The reason the Multisim results didn't match the calculated results is not the fault of Multisim, but rather the fault of the approach. The difference between a gain ratio of 2, the desired result, and that of 1.5, the Multisim result, is ~2.5db. That is far from the mark. That puts the 6db rolloff out at about 13khz rather than 9.6khz; right where using C = 1/2pifR to resolve the problem would put it.

 

[vonsproken]

Hi, I'm only in my first year at college so have done very little on phase angle and reactance. The teacher only requires that I do it the way shown above, same as this website

**broken link removed**

Although saying this I will still work out the proper theory to it, just give me later tonight and I will show you my attempt - lots of other assignments to get done aswell.

 

[MRCecil]

Your link shows the low pass filter you described with the equation you used. Note that the equation cited is for the "corner frequency" of the filter, the 3db point in the rolloff. The note even describes the value at that point as .707 of Vin. (db = 20log Vmeas/Vref=20log .707=3db

The criteria you described initially set the gain ratio at the two frequencies at 0.5 (3/6) with Vref at 1khz and Vmeas at 9.6khz . That is -6db not -3db. Did your instructor give you the wrong information for this problem or did it get jumbled in the translation?

 

[vonsproken]

Hi, I totally messed up and misread the question, some reason I was thinking that the breakpoint frequency was half the voltage gain - I just looked through a past assignment and realised that it was 0.707 (1/ √2) of the input voltage.

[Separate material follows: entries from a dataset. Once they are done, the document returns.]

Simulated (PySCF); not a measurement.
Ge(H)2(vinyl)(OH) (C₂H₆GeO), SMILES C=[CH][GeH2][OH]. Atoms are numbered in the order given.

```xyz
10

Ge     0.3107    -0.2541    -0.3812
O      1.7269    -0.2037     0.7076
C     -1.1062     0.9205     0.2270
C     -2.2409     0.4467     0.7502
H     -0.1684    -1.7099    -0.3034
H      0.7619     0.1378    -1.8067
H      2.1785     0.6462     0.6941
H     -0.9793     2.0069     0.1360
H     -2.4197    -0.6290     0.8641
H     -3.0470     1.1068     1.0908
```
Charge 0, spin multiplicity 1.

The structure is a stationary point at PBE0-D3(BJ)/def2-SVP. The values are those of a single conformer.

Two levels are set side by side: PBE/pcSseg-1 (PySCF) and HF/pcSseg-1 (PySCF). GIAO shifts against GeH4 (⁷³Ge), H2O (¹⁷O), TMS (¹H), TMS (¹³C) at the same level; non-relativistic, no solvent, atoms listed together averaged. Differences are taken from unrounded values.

So my working and results are correct because I get an output of aproximately 4V, 0.707 x 6V = 4.24V

Thanks, if you had not pointed out my error I would have still been racking my brain.

I would like to thank everyone for helping me even though what I was asking was totally different to what I was needing, thanks MrCecil, MrAl and Castilho.

 

[Roff]

Your results are not what I get by using the breakpoint method. See attached.

 

[vonsproken]

Your capacitor value is twice that of mine.

1 / 2 x pi x 40200 x 9600 = 412.4pF

 

[Roff]

Your capacitor value is twice that of mine.

1 / 2 x pi x 40200 x 9600 = 412.4pF

Yours is wrong. The RC feedback rolls off at 6dB per octave. To get 6dB attenuation at 9.6kHz relative to the DC gain (your teacher used 1kHz), your breakpoint needs to be an octave below 9.6kHz, i.e., 4.8kHz. Did you study the graph I posted?

 

[crutschow]

Hi, I totally messed up and misread the question, some reason I was thinking that the breakpoint frequency was half the voltage gain - I just looked through a past assignment and realised that it was 0.707 (1/ √2) of the input voltage.

You probably remember someone saying it's the half-power point, which is the 1/√2 voltage point.

 

[MrAl]

Hello again,


There are several approaches to this problem, at least three i can think of offhand:
1. Parallel Impedances (approximation)
2. Pole Placement with initial Parallel Impedance calculation (approximation)
3. A full circuit analysis and determination of R and C explicitly (exact)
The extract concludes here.